Moreover, steam is more efficiently utilized because low, continuous steam flow is less expensive than several intermittent injections with breakthrough.
It is desirable that pressure and temperature measuring devices be placed in the bottom of the injection well and the pressure and temperature recorded during this shut-in period. These pressure and temperature devices can be monitored to determine when the pressure has decreased sufficiently to indicate the proper time for commencing continued injection of low pressure steam at reduced rates into the formation. The actual oil production rates will be an additional factor in determining when low pressure fluid e.g. steam must be injected.
The term heated fluid, as used herein, is understood to mean a fluid having a temperature considerably higher e.g. 150° to 1,000° F. than the temperature of formation into which it is injected. It could be a heated gas or liquid such as steam or hot water and it could contain surfactants, solvents, oxygen, air, inert inorganic gases, and hydrocarbon gases.
Although the heated fluid in the initial and subsequent injection sequences described above were the same, i.e. steam, these fluids may differ. For example, the initially injected fluid may be steam and the second injected fluid may be hot water or vice versa. As a further example, the initial fluid may be hot water and the subsequent fluid may be super-heated steam. Any suitable agent for increasing the mobility of the viscous hydrocarbons may be added to the heated fluid.

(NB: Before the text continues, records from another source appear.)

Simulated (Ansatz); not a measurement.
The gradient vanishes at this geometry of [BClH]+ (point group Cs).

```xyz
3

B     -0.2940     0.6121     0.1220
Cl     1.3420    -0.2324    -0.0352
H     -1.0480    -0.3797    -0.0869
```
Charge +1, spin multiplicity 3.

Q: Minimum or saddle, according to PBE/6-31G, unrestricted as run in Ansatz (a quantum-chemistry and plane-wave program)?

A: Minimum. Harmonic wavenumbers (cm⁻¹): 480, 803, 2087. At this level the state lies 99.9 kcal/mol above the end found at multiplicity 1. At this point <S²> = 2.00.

The method of the present invention is not restricted to a particular well pattern, but can be employed in oil fields in which the wells are arranged according to previously existing patterns. The injection, shut-in and production periods for two equivalent sets of wells may coincide.
While this steam injection process is particularly suitable for thick deposits of heavy viscous hydrocarbons such as bitumen in tar sands, it should be understood that this invention may be employed to recover hydrocarbons of much higher API gravity, e.g. 25° to 40° API. Thus, it is also within the scope of this invention to imploy the method described herein to recover liquids from any substerranean strata which may be thermally stimulated.
This invention is further illustrated by referring to the following example based on a field test which is offered only as an illustrative embodiment of the invention and is not intended to be limited or restrictive thereof.
A tar sand formation is located at a depth of 1,000 feet and has a thickness of 75 feet. The hydrocarbon viscosity is so high that it is essentially immobile at the formation temperature which is about 55° F. The formation pressure is 450 psig and the in situ permability to the flow of water is 1000 millidarcies.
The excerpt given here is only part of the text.